I am late to the party, but I still remember how I struggled to grok the difference, so I’ll add my 3 cents.
Superficially, those concepts are pretty similar: both allow to define a set of functions that we can attach to module/type. However, the devil lies in the details.
In programming, it is often true that the more restrictive a thing is, the more powerful it becomes, because it can provide more guarantees.
Protocols are the more restrictive and therefore more powerful of the two.
The restriction is that all the functions in the protocol need to start with the same data type.
The super power is that you can define the implementation separately from the protocol definition and type definiion.
E.g. authentication library can define %Account{}
struct, Jason defines Jason.Encoder
and you in your application can define implementation of Jason.Encoder
for %Account{}
struct without touching source code of either of them.
This trick is heavily used to decouple stuff.

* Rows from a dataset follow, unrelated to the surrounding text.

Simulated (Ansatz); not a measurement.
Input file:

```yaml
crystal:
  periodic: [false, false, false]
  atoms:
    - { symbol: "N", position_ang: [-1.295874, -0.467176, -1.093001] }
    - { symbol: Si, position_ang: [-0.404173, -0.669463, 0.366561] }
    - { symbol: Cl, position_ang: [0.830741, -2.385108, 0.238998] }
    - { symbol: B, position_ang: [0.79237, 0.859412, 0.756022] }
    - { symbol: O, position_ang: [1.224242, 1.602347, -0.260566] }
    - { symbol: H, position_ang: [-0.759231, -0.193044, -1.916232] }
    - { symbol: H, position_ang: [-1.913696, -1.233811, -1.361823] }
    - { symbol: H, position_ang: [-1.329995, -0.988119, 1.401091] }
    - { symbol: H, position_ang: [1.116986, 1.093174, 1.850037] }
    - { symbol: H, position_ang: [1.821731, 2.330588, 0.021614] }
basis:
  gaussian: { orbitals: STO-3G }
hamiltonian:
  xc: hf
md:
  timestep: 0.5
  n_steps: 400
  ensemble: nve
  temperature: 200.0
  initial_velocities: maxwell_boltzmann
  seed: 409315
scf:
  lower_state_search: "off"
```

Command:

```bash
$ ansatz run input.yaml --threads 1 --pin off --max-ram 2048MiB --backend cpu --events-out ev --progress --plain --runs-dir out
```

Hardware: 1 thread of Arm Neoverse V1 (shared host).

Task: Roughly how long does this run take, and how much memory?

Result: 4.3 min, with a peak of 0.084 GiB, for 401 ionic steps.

Phoenix does not know anything about Ecto and can be used without it.
Ecto does not know anything about Phoenix and can be used without it.
However, Phoenix defines a couple of protocols like Phoenix.Html.FormData
that is implemented for Ecto.Changeset
in a totally separate repository phoenix_ecto
. This makes Phoenix and Ecto work wonderfully together without coupling them.
Behaviours are the less powerful, but more generic of the two.
They are defined on modules instead of data types. We could imagine Jason.Encoder
behaviour defining to_json
function. We could implement it for a module that defines our struct, but we could not do it for externally the %Account{}
struct from authentication library. This is the power loss in comparison to protocols.
However, we can define functions in a behaviour however we want. We are not restricted with all functions taking the same data type as their first argument. This allows us to build machinery that does some common operations and differs in details. E.g. GenServer
always does the same juggling with messages and timeouts and the actual business logic that is interesting is defined in callbacks.
Behaviours are often used for explicitly mocking modules:
- Define a behaviour
- Make production code implement it
- Make mock code also implement it
Another example could be a generic HTTP client, that performs calls, retries and handles failures in a common way, but you can provide different request data and parsing responses in callback modules.
Summary
Use protocols when:
- you have a set of functions working on a particular data type
- you want to allow adding more data types
Use behaviours when:
- you have a set of functions (this time they don’t have to have anything in common)
- you have some generic logic that calls those functions.